The 32-page booklets that GN used to advertise Glacier as recently as 1949 have, less than a decade later, been replaced by this three-panel brochure, the equivalent of six pages. (Or perhaps there was also a 32-page booklet in 1958 that I don’t have in my collection–but I doubt it.)
The brochure offered one-, two-, three-, five-, and ten-day tours including all meals, lodging, and transportation in the park. The one-day tours spent a night at either the Glacier Park Hotel or Lake McDonald Hotel then a bus tour over Going-to-the-Sun Highway. With three meals and a cruise on Lake McDonald it cost about $30 per person double occupancy (about $200 today). The best daily rate was a ten-day tour with three nights at Glacier, three at Many Glacier, two at Prince of Wales, and two at Lake McDonald. Including thirty meals, three lake cruises, and five bus rides the total cost was about $187 per person double occupancy (about $1,200 today).
The brochure also gives basic hotel rates. All four hotels–Glacier, McDonald, Many Glacier, and Prince of Wales–cost $10 per night for one person, $16 for two, and $21 for three (multiply by 6.5 to convert to today’s money), with “deluxe rooms” being $3.50 more per person per night (though it doesn’t say what makes them deluxe). Breakfast, lunch, and dinner at any of the hotels cost $1.75, $2.00, and $4.25, respectively, or $8 total (about $50 today).

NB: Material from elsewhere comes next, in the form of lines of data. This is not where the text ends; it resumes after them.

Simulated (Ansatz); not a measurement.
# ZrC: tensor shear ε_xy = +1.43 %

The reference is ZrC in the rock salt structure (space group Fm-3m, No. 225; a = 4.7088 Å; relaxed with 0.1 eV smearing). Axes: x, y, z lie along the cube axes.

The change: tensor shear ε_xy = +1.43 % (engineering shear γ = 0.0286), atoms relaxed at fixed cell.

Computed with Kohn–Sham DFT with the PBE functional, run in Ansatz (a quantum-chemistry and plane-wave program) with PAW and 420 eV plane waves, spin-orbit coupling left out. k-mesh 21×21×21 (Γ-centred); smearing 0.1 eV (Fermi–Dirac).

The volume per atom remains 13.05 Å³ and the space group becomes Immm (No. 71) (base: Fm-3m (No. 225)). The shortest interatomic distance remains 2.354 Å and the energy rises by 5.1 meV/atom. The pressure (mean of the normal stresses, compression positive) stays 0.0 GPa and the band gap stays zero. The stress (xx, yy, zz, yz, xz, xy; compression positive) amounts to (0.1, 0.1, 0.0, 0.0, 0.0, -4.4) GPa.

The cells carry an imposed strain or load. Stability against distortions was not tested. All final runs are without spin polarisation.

Rates at the Swiftcurrent and Rising Sun motels were $12 per night for one person, and an additional dollar per person per night for more than one. This meant the motels were more expensive than the hotels for one, less for more than one. Cabins with “light housekeeping and centrally located showers” were even less.
Although this brochure was issued by the Glacier Park Company, which it says was owned by the Great Northern Railway, this is not a particularly rail-centric brochure. It notes that people can get to Glacier by auto on “new, modern U.S. Highways,” on the Western Star, by Northwest Orient Airlines to Kalispell or Western Airlines to Cut Bank, or by Greyhound bus to West or East Glacier.